In the preferred embodiment, the sealing element rotates within the upper body. The preferred embodiment utilizes a plurality of bearings located at the uppermost and lowermost ends of the upper body. One set of bearings is configured to support the vertical load placed upon the upper body. A second set of bearings is configured to support the horizontal load placed upon the upper body. The position and division of workload between the first set of bearings and the second set of bearings decrease the harmonic vibrations at the extreme ends caused by the rotating drill pipe, thus increasing the service life of the bearings.
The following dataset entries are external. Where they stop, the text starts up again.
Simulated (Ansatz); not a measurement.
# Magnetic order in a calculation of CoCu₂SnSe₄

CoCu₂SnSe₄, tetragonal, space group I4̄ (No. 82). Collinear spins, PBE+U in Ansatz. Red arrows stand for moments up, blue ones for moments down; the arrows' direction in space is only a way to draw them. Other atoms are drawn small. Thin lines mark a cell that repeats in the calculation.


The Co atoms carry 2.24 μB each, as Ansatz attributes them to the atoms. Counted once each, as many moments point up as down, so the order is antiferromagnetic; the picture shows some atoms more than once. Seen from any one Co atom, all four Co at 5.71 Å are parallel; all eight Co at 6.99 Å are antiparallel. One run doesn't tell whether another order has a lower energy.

BRIEF DESCRIPTION OF THE DRAWINGS

The novel features believed characteristic of the invention are set forth in the appended claims. The invention itself, however, as well as a preferred mode of use, further objectives and advantages thereof, will best be understood by reference to the following detailed description of an illustrative embodiment when read in conjunction with the accompanying drawings, wherein:

FIG. 1 is a prior art blowout control stack, including a rotating blowout preventer, a pipe ram, blind ram, and gas injection;

FIG. 2 is a blowout control stack with a Rotating Pressure Control Head, an annular ram, a blind ram, and gas injection;

FIG. 3 is a cross-sectional elevation view of the upper body;

FIG. 4 is a plan view of the upper body taken along line 4-4 in FIG. 3;

FIG. 5A is a cross-sectional plan view of the upper body taken along line 5A-5A in FIG. 3;

FIG. 5B is a cross-sectional plan view of the upper body taken along line 5B-5B in FIG. 3;

FIG. 5C is a cross-sectional plan view of the upper body taken along line 5C-5C in FIG. 3;

FIG. 6 is a plan view of the lower body;

FIG. 7 is a cross-sectional elevation view of the lower body taken along line 7-7 in FIG. 6;

FIG. 8 is an elevation view of the alignment of the upper body and the lower body;

FIG. 9 is an elevation view of the insertion of the upper body into the lower body;

FIG. 10 is an elevation view of the securement of the upper body to the lower body;

FIG. 11 is a cross-sectional plan view of the insertion of the upper body into the lower body taken along line 11-11 in FIG. 9;

FIG. 12 is a cross-sectional plan view of the securement of the upper body to the lower body taken along line 12-12 in FIG. 10;

FIG. 13 is a cross-sectional elevation view of the insertion of the upper body into the lower body taken along line 13-13 in FIG. 11;

FIG. 14 is a cross-sectional elevation view of the securement of the upper body to the lower body taken along line 14-14 in FIG. 12;

FIGS. 15A and B are an exploded view of the present invention;

FIG. 16 is a cross sectional view of the present invention with the sealing element in a relaxed position;

FIG. 17 is a cross sectional view of the present invention with the sealing element in a contracted position;

FIG. 18 is a cross sectional view of the present invention with the sealing element in an expanded position;

FIG. 19 is a blowout control stack with the Modified Rotating Pressure Control Head, an annular ram, a blind ram, and gas injection;

FIG. 20 is a plan view of the modified lower body; and

FIG. 21 is a cross sectional view of the modified lower body taken along line 21-21 in FIG. 20.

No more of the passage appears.